We use a rather simple compression algorithm, that stores the packed data as a sequence of bytes. Each byte codes for zero, one or two lost positions, as follows: Codes 0-189 encode the next two lost positions, when their two run lengths totals 18 or less. For example, code 0 means 0+0 run length (so two immediate consecutive ones), code 1 means 0+1 (101...), code 2 1+0 (011...) etc., until code 189 means 18+0 (00000000000000000011...). codes 191-255 are used to encode a single lost position, where code 191 means it immediately follows (run length 0), code 192 means it has run-length 1, and so on until code 255 means run length 64. Note that single-position codes with a run-length of 18 or smaller imply a certain number of zero bits after the lost position they code for as well, or a double code could have been used. So code 193 means run length 2, but as there are double codes for 2+n upto n=16, the latter meaning 001[16 zeros]1, the fact that none of these was used implies 17 zeros must follow, i.e. code 193 means 001[17 zeros]. Such trailing zeros then do not have to be encoded in the next symbol, enhancing the chances that a more compact encoding can be used. Finally, code 190 means 64 zeros, and is used as a spacer when the next lost position is out of range of even the single encodings.
If this coding scheme is used on totally random scatterings of one-bits, making up a fraction f of the total (the rest being zero bits), the probability that a run length cannot be encoded in a single byte is (1-f)^64.

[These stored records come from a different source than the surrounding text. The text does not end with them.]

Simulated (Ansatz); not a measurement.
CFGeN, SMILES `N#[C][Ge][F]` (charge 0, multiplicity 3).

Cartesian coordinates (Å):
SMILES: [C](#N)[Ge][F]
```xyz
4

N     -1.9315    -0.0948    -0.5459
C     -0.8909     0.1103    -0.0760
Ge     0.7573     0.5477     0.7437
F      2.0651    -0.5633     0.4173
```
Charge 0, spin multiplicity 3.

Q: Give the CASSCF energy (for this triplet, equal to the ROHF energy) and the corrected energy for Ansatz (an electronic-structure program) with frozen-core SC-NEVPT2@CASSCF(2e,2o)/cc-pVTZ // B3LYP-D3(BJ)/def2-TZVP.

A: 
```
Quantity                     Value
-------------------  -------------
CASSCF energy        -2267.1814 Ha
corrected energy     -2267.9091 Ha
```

To make an estimate of what compression to expect, and hence how much array space to reserve for the packed lists, we note that Lost positions are not expected to total more than about 50% of all positons. A single piece of black already covers some 8-20% of the board, and if a white King hapens to be on that 10%, black to move is certainly not lost. And black is supposed to have 3 or 4 pieces in the tablebases we are building. Furthermore, if another white piece is under fire, it is likely to be undefended, and capturing it usually also spoils the win for white. And white is also supposed to have 2-4 pieces. So 30-50% lost positions is actually very high, even for a totally won end-game.
As each 4-men disk chunk has 16M positions, encoding the run-length between the positions by 1 bytes, if half of them are won, would require 8MB. Encoding them by 2 bytes would require 16MB. But as a single byte works upto run length of 190, we can only need 2 bytes for every position in a lost(N) set if only 0.5% of the positions are lost(N), which would require then 100 cycles to make every position lost. Usually the bulk of the lost positions is concentrated in less than 10 cycles, and these cycles then have 5% of the positions declared as lost(N), implying an everage distance between them of only 20, so that 1 byte is likely to be enough to encode the bulk of the lost positions. We reserve 13MB on the disk per 4-men chunk, which should be enough to hold all packed lists for all lost(N). With the 2MB Won bitmap, we then need 15MB disk storage per chunk. For a 7-men pawnless tablebase we have 1/8 * 64^3 = 32K 4-men chunks, for a total size of 480 GB. This fits nicely on a 500GB hard drive, so there is no reason to economize further.
The other concern is the memory requirement of a single lost(N) list. Such a list is biggest when a very large fraction of the positions is in a single lost(N) set. As remarked, hardly ever more than 10% of all positions is lost(N) for any single N. In such a case the average spacing between lost(N) positions is only 10 positions, and virtually all run length will have single-byte encodings. With 10% of the positions requiring 8 bits, we have 0.8 bit per position, still making the lost(N) packed list smaller than the bitmap it represents (which uses 1 bit per position), even with this primitive encoding. But not by much. For most cycles it will be very much smaller, though.